However, despite the huge player base, competitive nature of the games, and the establishment of real-money tournaments, sports games have struggled to make their way onto the eSports scene. Given the colossal size of EA Sports, who make around $1 billion per year from in-game purchases on FIFA alone each year, one would assume that they’d seek the opportunities made by the budding eSports industry.

The total revenues of eSports recorded in 2017 were estimated to hit $620 million, seeing a rise of 43.7 percent from 2016 and expected to hit $1.6 in 2022, per Strategy Business. EA Sports have tried to wriggle in on the industry with real-money prizes for much-hyped online tournaments but have failed to gain legitimacy within eSports and much of its own fan base vying for the eSports experience.

There are fundamental flaws with the way that EA Sports has attempted to develop an eSport, but there may be hope for change following the successful launch of a different sports game developer creating a sports-based eSport-worthy tournament.

Pushing Ultimate Team

In the FIFA, NHL, and Madden games, Ultimate Team is the most popular online game mode by a very long way. Players love playing games, opening packs with in-game and real money in the hopes of getting a big player in return, and then building a team. People who play the likes of FIFA tend to be fans of the sport itself, and so they want to have the very best players in the world on their team. Take Cristiano Ronaldo, for example; as the cover star of FIFA 19 and the player with enough talent to make Juventus legitimate contenders for the Champions League at +550 with MoPlay, he boasts tremendous value in the game, leading to people opening hundreds of packs in pursuit of the world-beating star.

It makes sense that with its popularity and ability to generate cash, that EA would push Ultimate Team as its venture into online competitive play. But, because the game mode is play-to-win and the player only controls one character at a time, Ultimate Team has failed to stick with the eSports community. A third-party group, FVPA, do organize 11 vs. 11 games of Pro clubs for FIFA players seeking the authentic eSports experience but don’t get backing from the developer. When asked about the lack of support by Sport Techie, co-founder of FVPA Jean-Baptiste Pennes said that EA is late to eSports and are doing it the wrong way.

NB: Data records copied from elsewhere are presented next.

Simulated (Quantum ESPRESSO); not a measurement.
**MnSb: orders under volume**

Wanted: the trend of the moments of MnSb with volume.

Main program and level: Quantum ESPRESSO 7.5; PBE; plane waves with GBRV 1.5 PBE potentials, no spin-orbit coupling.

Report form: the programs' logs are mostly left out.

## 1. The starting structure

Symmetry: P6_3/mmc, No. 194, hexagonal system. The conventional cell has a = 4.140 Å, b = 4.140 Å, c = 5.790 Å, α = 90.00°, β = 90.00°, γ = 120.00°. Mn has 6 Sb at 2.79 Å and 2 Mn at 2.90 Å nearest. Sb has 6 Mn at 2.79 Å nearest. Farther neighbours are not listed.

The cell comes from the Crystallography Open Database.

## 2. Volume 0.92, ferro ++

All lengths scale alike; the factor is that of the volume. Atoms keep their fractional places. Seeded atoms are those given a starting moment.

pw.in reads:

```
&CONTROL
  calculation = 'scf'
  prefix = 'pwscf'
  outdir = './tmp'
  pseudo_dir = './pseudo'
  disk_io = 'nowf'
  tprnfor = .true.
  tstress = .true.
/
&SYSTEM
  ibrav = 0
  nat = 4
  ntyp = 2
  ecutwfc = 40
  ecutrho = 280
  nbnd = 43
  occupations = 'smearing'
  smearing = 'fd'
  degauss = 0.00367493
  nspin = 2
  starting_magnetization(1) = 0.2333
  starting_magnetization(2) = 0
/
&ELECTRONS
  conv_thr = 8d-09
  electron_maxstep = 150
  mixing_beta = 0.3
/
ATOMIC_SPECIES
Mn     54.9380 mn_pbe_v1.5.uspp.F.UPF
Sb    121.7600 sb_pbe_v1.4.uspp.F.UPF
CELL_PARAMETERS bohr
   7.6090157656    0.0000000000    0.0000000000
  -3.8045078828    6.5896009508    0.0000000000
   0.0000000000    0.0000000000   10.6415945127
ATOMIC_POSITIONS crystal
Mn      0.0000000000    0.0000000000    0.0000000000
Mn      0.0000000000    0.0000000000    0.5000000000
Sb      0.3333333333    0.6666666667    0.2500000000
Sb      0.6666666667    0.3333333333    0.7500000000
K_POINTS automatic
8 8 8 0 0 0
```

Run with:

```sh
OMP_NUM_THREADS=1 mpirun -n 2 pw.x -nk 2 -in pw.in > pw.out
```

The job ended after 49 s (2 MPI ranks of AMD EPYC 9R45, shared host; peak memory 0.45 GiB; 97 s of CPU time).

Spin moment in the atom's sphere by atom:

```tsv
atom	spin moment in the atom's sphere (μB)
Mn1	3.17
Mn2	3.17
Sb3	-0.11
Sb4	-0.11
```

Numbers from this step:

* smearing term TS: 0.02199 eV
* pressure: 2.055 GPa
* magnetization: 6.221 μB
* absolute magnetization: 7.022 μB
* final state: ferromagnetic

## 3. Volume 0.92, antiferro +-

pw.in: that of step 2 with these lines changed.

A sports-based eSport can be done

NBA 2K, developed by 2K Games, has successfully launched a tournament which allows the game to be recognized as a legitimate eSport. The inaugural NBA 2K League was launched in May 2018, featuring 5 vs. 5 gameplay in which artificial intelligence isn’t used, and players compete as their own unique characters (not real-life basketball players like LeBron James), leading to competitive matches purely determined by the skill of the players and their ability to play as a team.

EA Sports has the game mode, Pro Clubs, to make it onto the eSports scene and deliver legitimate eSports tournaments – the likes of which could grow to rival the industry’s current leaders. But, while Ultimate Team is still a huge money generator and legal across the world, EA will continue to push it as their venture into competitive online gaming.